Open briedel opened 2 months ago
Facing the same issue with 24.01
and 24.08
Facing the same issue with
24.01
and24.08
Try using Jemalloc instead of Malloc.
Jemalloc quickly returns allocated memory
Got the same problem when using onnxruntime
Same here, is there any news ?
using ONNX backend and a bge m3 onnx model. I fill up the gpu memory and never release...
Hi, can you please add this line at the end of config.pbtxt in triton and restart the server and see if this works or not?
parameters { key: "enable_mem_arena" value: { string_value: "1" } }
parameters { key: "memory.enable_memory_arena_shrinkage" value: { string_value: "gpu:0" } }
I might be wrong with the syntax here but basically you need to turn on the shrinkage for Cuda memory arena.

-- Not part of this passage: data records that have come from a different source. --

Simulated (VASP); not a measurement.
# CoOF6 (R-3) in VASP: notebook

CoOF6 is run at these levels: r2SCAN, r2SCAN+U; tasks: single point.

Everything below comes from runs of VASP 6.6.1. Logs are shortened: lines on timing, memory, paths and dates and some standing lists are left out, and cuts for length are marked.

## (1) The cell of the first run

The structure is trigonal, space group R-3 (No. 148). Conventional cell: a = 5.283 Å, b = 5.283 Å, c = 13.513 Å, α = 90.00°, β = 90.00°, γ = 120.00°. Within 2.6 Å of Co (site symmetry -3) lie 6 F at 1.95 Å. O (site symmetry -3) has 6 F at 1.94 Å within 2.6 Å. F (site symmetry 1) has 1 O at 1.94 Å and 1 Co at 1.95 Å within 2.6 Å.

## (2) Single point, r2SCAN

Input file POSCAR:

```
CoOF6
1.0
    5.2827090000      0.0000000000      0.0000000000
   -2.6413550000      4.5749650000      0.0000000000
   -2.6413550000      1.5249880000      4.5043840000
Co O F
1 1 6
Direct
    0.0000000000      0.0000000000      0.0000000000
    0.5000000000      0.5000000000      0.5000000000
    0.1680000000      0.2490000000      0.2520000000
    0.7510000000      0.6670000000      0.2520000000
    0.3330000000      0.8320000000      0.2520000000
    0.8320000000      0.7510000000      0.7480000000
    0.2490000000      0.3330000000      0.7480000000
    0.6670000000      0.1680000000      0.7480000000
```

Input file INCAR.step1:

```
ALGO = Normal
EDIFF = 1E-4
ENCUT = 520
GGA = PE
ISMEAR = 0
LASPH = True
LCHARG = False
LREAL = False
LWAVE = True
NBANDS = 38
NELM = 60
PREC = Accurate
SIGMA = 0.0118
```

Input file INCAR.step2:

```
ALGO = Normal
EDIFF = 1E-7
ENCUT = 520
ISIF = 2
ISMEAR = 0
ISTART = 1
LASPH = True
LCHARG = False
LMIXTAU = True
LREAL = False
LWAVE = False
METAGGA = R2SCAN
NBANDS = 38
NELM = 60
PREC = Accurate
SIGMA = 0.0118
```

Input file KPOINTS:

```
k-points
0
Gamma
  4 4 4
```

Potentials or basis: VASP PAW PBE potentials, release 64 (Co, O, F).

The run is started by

Please let me know if this works otherwise I will test it myself tomorrow and let you know the correct syntax which worked for me in past.
let me try rn !
Ok this works amazingly well ! Thank you so much.
Quick questions :
As I understand it was not a bug, just the ORT engine keep memory full and allocate inside. Is it better to keep it that way or your params are better on ?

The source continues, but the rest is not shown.